The writer ploughs on with his revising, but various troubling questions arise. Under what circumstances did his predecessor die? What is the significance of Lang’s falsification of his own political history? When the writer follows a trail that leads to a little-known, but powerfully connected American academic, he finds his own life in danger.
War crimes, CIA machinations, political assassination and conspiracy…these are The Ghost Writer’s materials.
Polanski has directed with his usual concise artistry. The film is both eerie and inquisitive from the outset. The image of an abandoned automobile on a ferry is disturbing. How is such a thing possible? What happened to the driver? Away we go.…
By this time, Polanski knows where to place his camera to create a dramatic and psychological effect, how long to hold a shot, how to direct his actors. He is one the few “classically trained” directors presently at work.
The score, by Alexandre Desplat, is unsettling, but musical and appealing, reminiscent at times of Bernard Herrmann’s work for Alfred Hitchcock (there are other Hitchcock-like touches in the film). The cinematography, by Pawel Edelman, catches at the bleakness of the setting and, more importantly, the events.
The performers are excellent. McGregor has done too many bad films, after a promising beginning, but The Ghost Writer reminds us what an unassuming, amusing and intense actor he is. Olivia Williams is generally very, very good, and here she does a distraught, bitter, occasionally charismatic politician’s wife—probably more charismatic than any actual contemporary politician’s wife—with great skill. Brosnan, who has appeared in numerous silly movies, including the Bond series, is also fine, as the glad-handing, cynical, not terribly bright or substantial former “world leader.”
Tom Wilkinson, as the sinister academic, strikes all the proper notes: the intellectual as right-wing thug, confident that his “disinterested” pronouncements on world affairs will be backed by brute force.

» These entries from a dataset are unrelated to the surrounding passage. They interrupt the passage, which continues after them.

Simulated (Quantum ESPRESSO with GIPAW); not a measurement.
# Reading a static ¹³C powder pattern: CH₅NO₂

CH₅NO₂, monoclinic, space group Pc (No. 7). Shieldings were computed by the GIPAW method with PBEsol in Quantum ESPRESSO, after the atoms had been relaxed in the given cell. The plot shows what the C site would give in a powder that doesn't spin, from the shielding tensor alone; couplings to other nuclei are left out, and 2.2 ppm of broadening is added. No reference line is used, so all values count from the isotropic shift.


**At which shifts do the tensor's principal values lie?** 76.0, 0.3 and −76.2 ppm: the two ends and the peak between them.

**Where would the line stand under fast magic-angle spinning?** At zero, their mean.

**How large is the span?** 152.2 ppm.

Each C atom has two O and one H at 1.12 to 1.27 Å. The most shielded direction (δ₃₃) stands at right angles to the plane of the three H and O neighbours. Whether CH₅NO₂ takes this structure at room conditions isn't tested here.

It must be said there are numerous unusual circumstances surrounding Polanski’s new film. In the first place, the filmmaker apparently finished post-production work while in a Swiss prison and later under house arrest at his ski chalet in Gstaad. The Polish-born director remains in Switzerland while various legal proceedings unfold.
In mid-February, the Swiss justice ministry’s deputy director explained that US authorities’ efforts to extradite Polanski were on indefinite hold, as far as his government was concerned, while the filmmaker’s lawyers pursue the effort to have him sentenced in California in absentia (presumably for time already served more than 30 years ago).
The course of Polanski’s own life has been bound up with the twists and turns, often tragic, of modern history. That remains the case: the attempt to return him to the US for some sort of scandalous show trial is a political campaign, in which prosecutors and media are appealing to the basest sentiments in the population. The Swiss, for their part, arrested Polanski to distract attention from banking scandals and win friends in Washington.
The novel on which The Ghost Writer is based—The Ghost (2007)—and its author, Robert Harris, carry with them their own peculiar features. Harris (born 1957 in Nottingham), a former journalist and BBC television reporter, turned to non-fiction writing in 1982, authoring a number of books on contemporary politics and politicians, and to historical fiction in 1992, when his Fatherland—an alternate history of the modern world, in which Germany had won World War II—was published in 1992. He has written a number of novels about ancient Rome.
Harris was initially an enthusiastic supporter of Tony Blair and New Labour. Indeed, the Observer noted, “At the 1997 election, Harris covered the country in Blair’s private aircraft and sat with him in his constituency as the results came in.” His eventual disillusionment with Blair, which began in earnest over the firing of cabinet minister (and Harris’s friend) Peter Mandelson in 2001 and culminated with Blair’s decision to participate in the Iraq War, led to a serious falling out. Harris considers Britain’s role in Iraq a major policy blunder, and generally criticizes New Labour from the point of view of its subservience to Washington.
This helps explain the political limitations of the novel and the film. While the portrayal of Lang-Blair and his wife as personalities is quite scathing—the pair are selfish, vindictive, opportunist to the core—many larger issues are passed over. As Stefan Steinberg observed in the WSWS, “Harris’s novel and script reduce the complexities of the British government’s involvement in the Iraq war and its post-Second World War subservience to the US to a CIA conspiracy.” Iraq’s vast oil reserves never come in for a mention, much less any other world-historical, geopolitical concerns.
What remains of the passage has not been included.